Wednesday, October 21, 2009

Pope: Man seeks and finds God better with prayer than with reason

» 10/21/2009 12:48

General audience, Benedict XVI illustrates the figure of Bernard of Clairvaux, the last of the Fathers of the Church. He expressed man's participation in the love of God, he devoted himself particularly to the figures of Jesus and Mary and not coincidentally is the one to whom Dante entrusts the prayer to Mary in Paradise. He fought the heresy of the Cathars and antisemitism.

Vatican City (AsiaNews) - "We too must recognize that man looks for and finds God better and more easily in prayer than in discussion”: this is the teaching that Benedict XVI has drawn from the life and works of St. Bernard of Clairvaux, "called the last of the Fathers of the Church," the figure to whom he devoted his catechesis today in the general audience.
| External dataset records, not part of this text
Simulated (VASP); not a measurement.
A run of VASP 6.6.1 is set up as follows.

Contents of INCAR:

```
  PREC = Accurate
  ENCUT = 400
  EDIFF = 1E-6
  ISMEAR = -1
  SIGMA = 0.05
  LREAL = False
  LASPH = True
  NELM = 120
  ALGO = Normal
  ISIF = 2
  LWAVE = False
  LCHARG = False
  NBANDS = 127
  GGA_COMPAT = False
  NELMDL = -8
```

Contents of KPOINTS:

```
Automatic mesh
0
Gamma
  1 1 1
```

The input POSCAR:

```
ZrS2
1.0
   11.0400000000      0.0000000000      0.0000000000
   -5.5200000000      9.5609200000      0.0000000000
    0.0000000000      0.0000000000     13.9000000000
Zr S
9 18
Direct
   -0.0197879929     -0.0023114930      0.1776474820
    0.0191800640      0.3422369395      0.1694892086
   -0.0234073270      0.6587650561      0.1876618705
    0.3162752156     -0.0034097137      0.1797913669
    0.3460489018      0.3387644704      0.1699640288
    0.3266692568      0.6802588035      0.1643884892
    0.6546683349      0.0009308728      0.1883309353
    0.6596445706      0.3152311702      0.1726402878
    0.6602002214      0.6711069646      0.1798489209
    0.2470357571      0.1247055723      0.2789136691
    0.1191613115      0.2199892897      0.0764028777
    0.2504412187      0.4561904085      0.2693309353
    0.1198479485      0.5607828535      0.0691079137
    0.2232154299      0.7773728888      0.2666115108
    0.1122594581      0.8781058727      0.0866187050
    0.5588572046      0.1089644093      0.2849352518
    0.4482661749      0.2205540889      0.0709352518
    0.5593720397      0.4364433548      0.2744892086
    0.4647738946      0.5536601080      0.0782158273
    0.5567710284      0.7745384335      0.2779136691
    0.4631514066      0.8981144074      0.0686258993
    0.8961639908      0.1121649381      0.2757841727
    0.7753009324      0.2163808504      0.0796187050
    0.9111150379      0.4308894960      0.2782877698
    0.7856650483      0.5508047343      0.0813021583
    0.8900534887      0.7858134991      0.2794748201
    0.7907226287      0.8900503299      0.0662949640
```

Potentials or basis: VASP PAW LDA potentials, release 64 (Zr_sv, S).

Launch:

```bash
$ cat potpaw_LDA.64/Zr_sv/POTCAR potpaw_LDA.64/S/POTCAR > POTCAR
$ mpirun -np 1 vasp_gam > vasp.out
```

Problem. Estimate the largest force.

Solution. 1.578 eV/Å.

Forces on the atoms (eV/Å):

Speaking to almost 40 thousand people in St. Peter's Square, the pope recalled the figure of the great Monk for whom "sometimes we claim to have resolved the fundamental questions about God, about man and the world with the powers of reason alone," but "without a deep faith in God, nourished by prayer and contemplation, from an intimate relationship with the Lord, our reflections on the divine mysteries are in danger of becoming a futile intellectual exercise, and lose their credibility".

Born in 1090 in Fontaines in France to a "numerous and fairly well-off," family Bernard studied grammar, rhetoric and dialectic and at 20 entered the monastery of Citeaux, "a new more agile monastic foundation, but also more rigorous” than the existing ones of the time, "At only 25 years of age he chose monastic life" and "looking at the lives of other monasteries called for a sober and measured lifestyle in eating and clothing and recommended care for the poor." In 1130 he began an "extensive correspondence with many” important but humble people. To these letters, many sermons, judgements and treaties must be added. He also began "to deal with serious problems of the Holy See and the Church."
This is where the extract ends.